CREATIVE MISCHIEF

 

 

When I was young, the comic for working class kids was the Beano.

It came out every week and cost about 6d (roughly 20p today).

Far-and-away the most popular characters were: Dennis the Menace, The Bash Street Kids, Minnie the Minx, and Roger the Dodger.

These were the funniest because they were the naughtiest.

Dennis was a total scruff and had a dog that was even scruffier called Gnasher.

Dennis’s main purpose in life was to play pranks on Softy Walter, who was always spotlessly clean, a complete swot, and the teacher’s pet.

The Bash Street Kids were similarly naughty, but their target was always the teacher.

Each week they’d find a way to humiliate him, cheat on exams, and avoid schoolwork.

Minnie the Minx was a tomboy, always in trouble for doing naughty things even boys were scared to do.

Roger the Dodger’s main purpose each week was, as his name suggests, finding clever ways to dodge anything requiring effort.
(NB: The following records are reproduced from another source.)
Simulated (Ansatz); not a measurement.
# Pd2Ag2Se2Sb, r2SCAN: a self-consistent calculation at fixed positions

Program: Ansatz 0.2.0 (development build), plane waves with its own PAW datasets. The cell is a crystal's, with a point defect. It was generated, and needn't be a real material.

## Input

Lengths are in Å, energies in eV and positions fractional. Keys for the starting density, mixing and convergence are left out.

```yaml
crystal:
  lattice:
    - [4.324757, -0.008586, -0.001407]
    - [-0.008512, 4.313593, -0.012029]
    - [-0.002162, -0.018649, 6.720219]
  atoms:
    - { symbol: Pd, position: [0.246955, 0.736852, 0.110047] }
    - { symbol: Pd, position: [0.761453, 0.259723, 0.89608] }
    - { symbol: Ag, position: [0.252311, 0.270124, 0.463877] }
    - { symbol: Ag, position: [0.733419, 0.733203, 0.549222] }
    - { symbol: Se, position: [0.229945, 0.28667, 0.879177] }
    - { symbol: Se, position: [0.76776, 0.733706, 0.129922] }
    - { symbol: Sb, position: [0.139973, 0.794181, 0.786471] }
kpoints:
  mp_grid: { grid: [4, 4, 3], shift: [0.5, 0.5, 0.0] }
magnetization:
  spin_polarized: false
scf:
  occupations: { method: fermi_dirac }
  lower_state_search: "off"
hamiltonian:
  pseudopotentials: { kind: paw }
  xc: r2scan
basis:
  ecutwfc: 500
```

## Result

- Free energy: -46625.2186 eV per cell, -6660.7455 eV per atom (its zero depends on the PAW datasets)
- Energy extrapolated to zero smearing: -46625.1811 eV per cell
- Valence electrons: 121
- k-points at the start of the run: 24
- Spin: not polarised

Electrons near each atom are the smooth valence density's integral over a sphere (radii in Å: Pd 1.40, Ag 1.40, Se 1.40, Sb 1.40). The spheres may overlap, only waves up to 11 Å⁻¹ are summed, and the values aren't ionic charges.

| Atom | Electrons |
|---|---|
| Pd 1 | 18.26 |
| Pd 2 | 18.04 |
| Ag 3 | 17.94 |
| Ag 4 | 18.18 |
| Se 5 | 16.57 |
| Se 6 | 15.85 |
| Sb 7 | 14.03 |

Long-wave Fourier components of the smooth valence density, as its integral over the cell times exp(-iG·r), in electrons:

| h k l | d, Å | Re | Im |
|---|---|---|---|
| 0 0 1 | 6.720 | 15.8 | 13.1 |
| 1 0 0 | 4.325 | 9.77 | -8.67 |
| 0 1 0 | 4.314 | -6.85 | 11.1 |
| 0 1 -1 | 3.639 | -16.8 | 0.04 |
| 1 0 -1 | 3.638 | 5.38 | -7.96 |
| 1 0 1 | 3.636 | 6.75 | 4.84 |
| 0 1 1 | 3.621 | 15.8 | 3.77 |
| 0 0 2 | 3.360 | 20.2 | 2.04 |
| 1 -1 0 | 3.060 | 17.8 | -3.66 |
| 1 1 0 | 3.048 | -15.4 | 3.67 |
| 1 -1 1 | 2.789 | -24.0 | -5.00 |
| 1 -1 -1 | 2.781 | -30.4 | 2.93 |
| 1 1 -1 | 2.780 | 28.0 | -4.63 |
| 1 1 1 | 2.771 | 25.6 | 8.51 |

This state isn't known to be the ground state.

What all these characters had in common was they were all naughty, but in ways that were also creative and fun.

Each week they’d find different ways to get into-and-out-of trouble, to steal someone else’s sweets, or skip detention, or break some other rules.

So, growing up, these became our role models: naughty, creative, and fun.

Of course, the naughtiness wasn’t wicked, it was cheeky, and it usually ended up with Dennis, or Minnie, or Roger getting punished anyway.

But all the fun was in breaking the rules.

Only characters like Softy Walter (who looked like Jacob Reese-Mogg) did what they were told, they were teacher’s pet, and led smug, boring lives.

I think that’s why, for my generation, creativity included a large element of naughtiness.

We grew up with naughtiness, and cheekiness, closely associated with fun.

Following the rules was dull.

So naturally, when we grew up, we wanted to do exciting, rule-breaking advertising and the approval of people in authority wasn’t important, quite the opposite.

The excitement of doing great work came way before security and obedience.

As Paul Arden would later say: “I simply didn’t have the diplomacy to be safe and steady. I can’t explain it. I just got into trouble all the time. That’s why I was fired so often. I was fired five times.”

The excitement and fun was what drove us and our work, not following orders.

As Steve Jobs said “Why would you want to join the navy when you could be a pirate?”

To Jobs it was obviously more fun to break the rules than just follow them.

His co-founder at Apple, Steve Wozniak, said a similar thing: “Misbehaviour is very strongly correlated with and responsible for creative thought.”

If you don’t overstep the boundaries how can you progress?

As one of my advertising heroes, Ed McCabe, said “Any ad that doesn’t cause a ruckus is a lousy ad. I’m constantly in trouble and I think that’s proof of my worth.”

Or, as George Lois said “In the act of creativity, being careful guarantees sameness and mediocrity, which means your work will be invisible.”

Creativity thrives on breaking rules; if all you ever do is obey the rules they can get a machine to do your job, hence the rise of AI.

That’s why one of the things I was proudest of was starting ‘The D&AD Advertising Rejects Course’.

We took people who had been rejected by the main D&AD Students Course, as not being good enough, and we trained them ourselves.

And it worked very well, the ‘rejects’ got more jobs than the people on the main course.

In fact, the second year we ran the course, we had people pretending to be rejects who’d actually been accepted on the main course.

But they pretended to be rejects because our course was more successful.

Many of those rejects ended up as creative directors, but they wouldn’t have been in the ad-business at all if we’d listened to the established authorities, who said they weren’t good enough to be in advertising.

There are many instances like that where the fun is in breaking the rules and questioning conventional thinking, because that’s where the energy is.

It only looks like ‘mischief’ to people who are frightened to challenge the status quo or go against established authority

Because another name for this sort of mischief is creativity.